As explained earlier, yes, you can make sure no older catalogs can be used by increasing the #version in the .cd (and what jabirulo explains above is probably the same, just from within the program code. I have never made a program with localization, so I see it from the translators POV and only know what is in the .cd and .ct files).
If you change that #version, all catalogs must have a version equal to than (note well: not equal or greater, but exactly equal). So if you change the #version from e.g. 1 to 2, a catalog with version 1.17 or 1.43 or 53.11 will not be loaded, only catalogs with 2.x, e.g. 2.1, 2.42, 2.123 etc. will work.
But if you want to use this to make sure nobody ever uses an obsolete catalog, you will have to increase the #version for each and every new release.
It was never meant for that. It is a mechanism you should use when you at one point absolutely need to restructure your .cd file and simply cannot keep the normal backwards compatibility any more. In the typical project, it will maybe happen once over the entire lifetime of the project.

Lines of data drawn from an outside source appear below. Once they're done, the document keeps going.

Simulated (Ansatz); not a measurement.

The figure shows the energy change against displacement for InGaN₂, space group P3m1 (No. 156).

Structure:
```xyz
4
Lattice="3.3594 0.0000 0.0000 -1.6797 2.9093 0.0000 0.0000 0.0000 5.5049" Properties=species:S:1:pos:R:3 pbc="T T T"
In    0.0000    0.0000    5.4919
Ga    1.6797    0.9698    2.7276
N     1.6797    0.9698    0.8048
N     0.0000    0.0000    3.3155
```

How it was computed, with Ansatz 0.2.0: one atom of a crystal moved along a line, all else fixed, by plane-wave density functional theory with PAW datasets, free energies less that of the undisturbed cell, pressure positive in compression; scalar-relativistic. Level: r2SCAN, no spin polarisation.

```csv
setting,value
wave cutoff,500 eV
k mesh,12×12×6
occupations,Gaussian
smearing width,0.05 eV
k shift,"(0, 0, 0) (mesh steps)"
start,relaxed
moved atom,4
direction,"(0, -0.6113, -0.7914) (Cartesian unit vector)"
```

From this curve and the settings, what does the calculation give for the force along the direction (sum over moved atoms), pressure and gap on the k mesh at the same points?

The intention of the system is to make it possible to use older catalogs as much as possible, letting Locale fall back to secondary user-preferred languages or finally to English when encountering strings not present in the .catalog.
This has worked fine and makes the whole translation work pretty relaxed, as all the translators can provide their revisions when they have time, and in the meantime no big problem is seen by the users, only an occasional English string. But of course only if the IDs are not shifted.
Again, you can choose to work against these intentions, but now I have explained them (to the best of my knowledge).